Copyright all Text and Images J.A. Hindle 2008
I don't know how long I'd been asleep for, but when I woke up, I was fifty foot up in an oak. A clear, bright sun had come up through the tree line, covering everything with a fine, golden light. It was already autumn and the leaves were pretty much all down. From here, the effect of the leaves on the ground was stunning, like a vast cloth of copper running all over.
Dawn had come in under a heavy blanket of mist, which had already burned off. But steam was still rising up from the wet earth, the ground erupting with the sound of water writhing in the new warmth. I was in an oak on the edge of an area of older trees, which overlooked a small valley full of coppice; hazel and blackthorn and elder interspersed. This lower storey was visible now as network of fine hemispheres, all lit brilliantly with the early morning sun. And because of the mild weather, the hazel had recently flowered into tubular catkins. They hung in their thousands, like a cascade of green fire. My breath poured out in white clouds.
It had been my first night in a tree and I'd slept in a hammock. Between one thing and another, I'd had the distinct feeling of being on a boat. Drifting off, I could feel the movement of the tree in the wind, a circular roll around the main mast of the trunk. And it was impossible not to be aware of the distance between my back and the forest floor. In the middle of the night, I'd been woken by the sound of creatures scuffling in the leaf litter beneath me.

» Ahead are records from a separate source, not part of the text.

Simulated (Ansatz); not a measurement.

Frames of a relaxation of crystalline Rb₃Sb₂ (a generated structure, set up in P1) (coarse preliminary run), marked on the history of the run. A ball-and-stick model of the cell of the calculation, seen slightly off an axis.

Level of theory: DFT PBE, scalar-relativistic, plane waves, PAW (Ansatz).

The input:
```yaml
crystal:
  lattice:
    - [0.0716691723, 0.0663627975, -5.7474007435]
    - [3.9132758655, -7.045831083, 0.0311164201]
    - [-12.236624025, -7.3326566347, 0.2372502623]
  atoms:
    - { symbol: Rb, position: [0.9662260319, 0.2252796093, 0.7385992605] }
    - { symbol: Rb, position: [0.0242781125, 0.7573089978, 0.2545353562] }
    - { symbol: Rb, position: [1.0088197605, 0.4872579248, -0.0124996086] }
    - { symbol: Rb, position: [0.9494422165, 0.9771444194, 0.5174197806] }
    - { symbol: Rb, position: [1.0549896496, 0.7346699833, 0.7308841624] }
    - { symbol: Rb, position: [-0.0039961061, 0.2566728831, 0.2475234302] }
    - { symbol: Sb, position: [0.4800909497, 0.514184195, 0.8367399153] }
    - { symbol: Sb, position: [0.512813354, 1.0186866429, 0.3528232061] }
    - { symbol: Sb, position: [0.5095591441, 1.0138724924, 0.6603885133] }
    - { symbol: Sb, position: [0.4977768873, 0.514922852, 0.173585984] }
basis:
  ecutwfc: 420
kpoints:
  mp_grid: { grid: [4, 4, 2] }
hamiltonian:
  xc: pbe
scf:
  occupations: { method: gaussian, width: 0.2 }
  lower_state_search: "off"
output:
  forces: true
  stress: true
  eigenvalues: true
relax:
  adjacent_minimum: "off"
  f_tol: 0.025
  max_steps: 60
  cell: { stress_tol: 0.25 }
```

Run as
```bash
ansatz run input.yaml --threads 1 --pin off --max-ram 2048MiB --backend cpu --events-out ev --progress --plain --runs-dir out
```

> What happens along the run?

I'd kept my sleeping bag half unzipped so I could stay 'clipped on'; the umbilical cow's tail of my climbing harness winding out and securing me to a separate loop of rope tied to a branch. Sleeping in your harness isn't much fun though, so the next day I pulled up two sheets of corrugated iron and wedged them against the framework of the treehouse to form a safe, windproof corner. The house was still the barest of frames; two levels of four-by-two timber lashed in a rectangle around the trunk. Two plywood boards helped form the floor, with a blue plastic tarp for the roof.
A man called Ed lived in the next tree along, connected by a rope walkway. Ed had red dreadlocks and a little methylated stove. Just after dawn, he'd start banging a tin pan with a spoon and I'd clamber over for tea and muesli. Getting up at dawn wasn't so bad as it was pushing November and the nights were getting long. But the muesli always tasted of meths.